[PATCH] drm/ttm: fix busy memory to fail other user

Christian König ckoenig.leichtzumerken at gmail.com
Thu Apr 25 06:56:51 UTC 2019


Am 24.04.19 um 13:40 schrieb Chunming Zhou:
> basically pick up Christian idea:
>
> 1. Reserve the BO in DC using a ww_mutex ticket (trivial).

Please split that step into a separate patch.

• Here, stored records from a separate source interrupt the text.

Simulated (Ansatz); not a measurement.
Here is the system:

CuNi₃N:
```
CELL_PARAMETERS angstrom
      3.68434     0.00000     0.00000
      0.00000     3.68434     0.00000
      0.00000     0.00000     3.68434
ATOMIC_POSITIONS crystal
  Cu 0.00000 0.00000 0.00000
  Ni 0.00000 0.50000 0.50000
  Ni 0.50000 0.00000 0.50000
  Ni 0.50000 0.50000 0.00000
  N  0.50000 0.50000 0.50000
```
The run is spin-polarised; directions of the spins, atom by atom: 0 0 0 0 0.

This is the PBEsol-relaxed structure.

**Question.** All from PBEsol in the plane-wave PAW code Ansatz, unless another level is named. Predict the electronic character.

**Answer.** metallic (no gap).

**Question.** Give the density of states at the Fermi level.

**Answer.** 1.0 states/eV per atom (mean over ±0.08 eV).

> 2. If we then run into this EBUSY condition in TTM check if the BO we need memory for (or rather the ww_mutex of its reservation object) has a ticket assigned.
> 3. If we have a ticket we grab a reference to the first BO on the LRU, drop the LRU lock and try to grab the reservation lock with the ticket.
> 4. If getting the reservation lock with the ticket succeeded we check if the BO is still the first one on the LRU in question (the BO could have moved).
> 5. If the BO is still the first one on the LRU in question we try to evict it as we would evict any other BO.
> 6. If any of the "If's" above fail we just back off and return -EBUSY.
>
> Change-Id: I21423fb922f885465f13833c41df1e134364a8e7
> Signed-off-by: Chunming Zhou <david1.zhou at amd.com>
> ---
>   drivers/gpu/drm/amd/amdgpu/amdgpu_object.c    | 14 ++++-
>   drivers/gpu/drm/amd/amdgpu/amdgpu_object.h    |  3 +-
>   drivers/gpu/drm/amd/amdgpu/amdgpu_ras.c       |  2 +-
>   drivers/gpu/drm/amd/amdgpu/amdgpu_ttm.c       |  2 +-
>   .../gpu/drm/amd/display/amdgpu_dm/amdgpu_dm.c | 22 +++++--
>   drivers/gpu/drm/ttm/ttm_bo.c                  | 58 +++++++++++++++++--
>   include/drm/ttm/ttm_bo_api.h                  |  1 +
>   7 files changed, 86 insertions(+), 16 deletions(-)
>
> diff --git a/drivers/gpu/drm/amd/amdgpu/amdgpu_object.c b/drivers/gpu/drm/amd/amdgpu/amdgpu_object.c
> index affde72b44db..e08ff2244070 100644
> --- a/drivers/gpu/drm/amd/amdgpu/amdgpu_object.c
> +++ b/drivers/gpu/drm/amd/amdgpu/amdgpu_object.c
> @@ -791,6 +791,7 @@ void amdgpu_bo_unref(struct amdgpu_bo **bo)
>    * @domain: domain to be pinned to
>    * @min_offset: the start of requested address range
>    * @max_offset: the end of requested address range
> + * @ticket: struct ww_acquire_ctx ticket, if the pin BO has a ticket assigned
>    *
>    * Pins the buffer object according to requested domain and address range. If
>    * the memory is unbound gart memory, binds the pages into gart table. Adjusts
> @@ -808,10 +809,17 @@ void amdgpu_bo_unref(struct amdgpu_bo **bo)
>    * 0 for success or a negative error code on failure.
>    */
>   int amdgpu_bo_pin_restricted(struct amdgpu_bo *bo, u32 domain,
> -			     u64 min_offset, u64 max_offset)
> +			     u64 min_offset, u64 max_offset,
> +			     struct ww_acquire_ctx *ticket)
>   {
>   	struct amdgpu_device *adev = amdgpu_ttm_adev(bo->tbo.bdev);
> -	struct ttm_operation_ctx ctx = { false, false };
> +	struct ttm_operation_ctx ctx = {
> +                .interruptible = false,
> +                .no_wait_gpu = false,
> +                .resv = bo->tbo.resv,
> +		.ticket = ticket,

We can actually get the ticket from the BO using bo->resv->lock.ctx. 
That should make the whole patch less work.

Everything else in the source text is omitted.